Dialectical Hermeneutic

How have Marxist thinkers conceived and theorized the dialectical hermeneutic practice? What assumptions, contradictions, philosophical and political commitments have shaped the modes of interpretation that emerge from the Marxist tradition? How has Marxist thought imagined the relation between reading and history, the production of literary form and the operation of ideology, the work of critique, and the material conditions that sustain it?

This working group explores Marxist hermeneutics not as a stable method, but as a terrain of theoretical struggle. We are interested in how Marxist thinkers have interrogated the act of interpretation itself—its function as a political act, its embedding in class struggle as the great plot of history, and its entanglement with the production and reproduction of ideology. We pay particular attention to conceptions of dialectics as an interpretive strategy, a conceptual commitment, and a way of thinking—one that treats contradiction not as error or failure, but as the very structure through which meaning, form, and historical process unfold. Rather than applying a fixed set of tools to texts, we trace how those tools emerged, shifted, and were contested within the Marxist tradition.

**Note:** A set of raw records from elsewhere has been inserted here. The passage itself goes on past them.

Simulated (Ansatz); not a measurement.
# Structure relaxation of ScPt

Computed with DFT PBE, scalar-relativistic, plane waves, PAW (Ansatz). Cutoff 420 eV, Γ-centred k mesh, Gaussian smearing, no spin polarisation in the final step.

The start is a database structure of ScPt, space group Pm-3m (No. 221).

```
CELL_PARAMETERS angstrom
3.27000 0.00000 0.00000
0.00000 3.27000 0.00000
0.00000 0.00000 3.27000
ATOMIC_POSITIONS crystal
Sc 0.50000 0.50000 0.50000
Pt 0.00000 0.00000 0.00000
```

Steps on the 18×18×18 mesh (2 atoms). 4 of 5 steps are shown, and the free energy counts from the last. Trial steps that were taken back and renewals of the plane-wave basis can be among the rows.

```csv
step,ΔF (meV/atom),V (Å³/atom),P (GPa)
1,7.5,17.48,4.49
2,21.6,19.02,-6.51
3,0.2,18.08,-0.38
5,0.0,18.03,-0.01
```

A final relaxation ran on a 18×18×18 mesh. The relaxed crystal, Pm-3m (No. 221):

Our aim is to: (a) Rethink interpretation as a political act, historically situated and materially conditioned. (b) Explore the relation between hermeneutics and the philosophy of history within Marxist thought. (c) Consider the singularity of Marxist hermeneutics with respect to other hermeneutic traditions. (d) Analyze how shifting models of base and superstructure have shaped cultural criticism. (e) Consider history as the overarching horizon of interpretation, shaping both cultural analysis and hermeneutic practice as historically embedded. (f) Situate interpretation within capitalist modernity, attending to colonialism and imperialism as historical forces that shape both cultural production and hermeneutic possibility. (g) Draw connections between Marxist hermeneutics and political ecology, especially where interpretation meets environmental crisis, extractivism, and the ideological construction of nature. (h) Study definitions of dialectics as a coherent, distinct, and robust epistemology beyond the empirical positivism dominating mainstream intellectual approaches.

In our meetings, we will focus on three complementary dimensions: (1) the analysis of hermeneutic models developed by Marxist thinkers across historical and geographical contexts; (2) close attention to their concrete interventions in literary and cultural criticism—for example, Jameson reading Balzac, Federici reading the witch hunts, or Mariátegui reading Arguedas; and (3) a sustained engagement with thinkers from the Global South whose work expands and reorients Marxist hermeneutics through critiques of colonialism, capitalism, and epistemology. We will read authors such as Karl Marx, Walter Benjamin, Georg Lukács, Louis Althusser, Pierre Macherey, Fredric Jameson, Silvia Federici, José Carlos Mariátegui, and Roberto Schwarz, among others. Readings will span foundational texts and meta-critical reflections, with attention to form, contradiction, utopia, and the dialectics of ideology. We will also engage with thinkers from the Global South—including Aníbal Quijano, Frantz Fanon, Gayatri Spivak, Aijaz Ahmad,

Silvia Rivera Cusicanqui, and Angela Davis—whose work challenges the Eurocentric framing of Marxist criticism and rethinks the politics of interpretation in relation to colonialism, race, and epistemic location. In tracing the philosophical genealogy of dialectical thinking, we will also revisit the role of Hegel as a foundational but contested figure in the development of Marxist hermeneutics.

We meet biweekly for two hours. During Fall 2025, we aim to develop a shared conceptual ground for rethinking dialectical hermeneutics as a political and philosophical practice—and for reading critique historically. For Spring 2026, we will expand our focus to examine how thinkers from the Global South have transformed and expanded Marxist hermeneutics through situated critiques of colonialism, capitalism, and epistemology.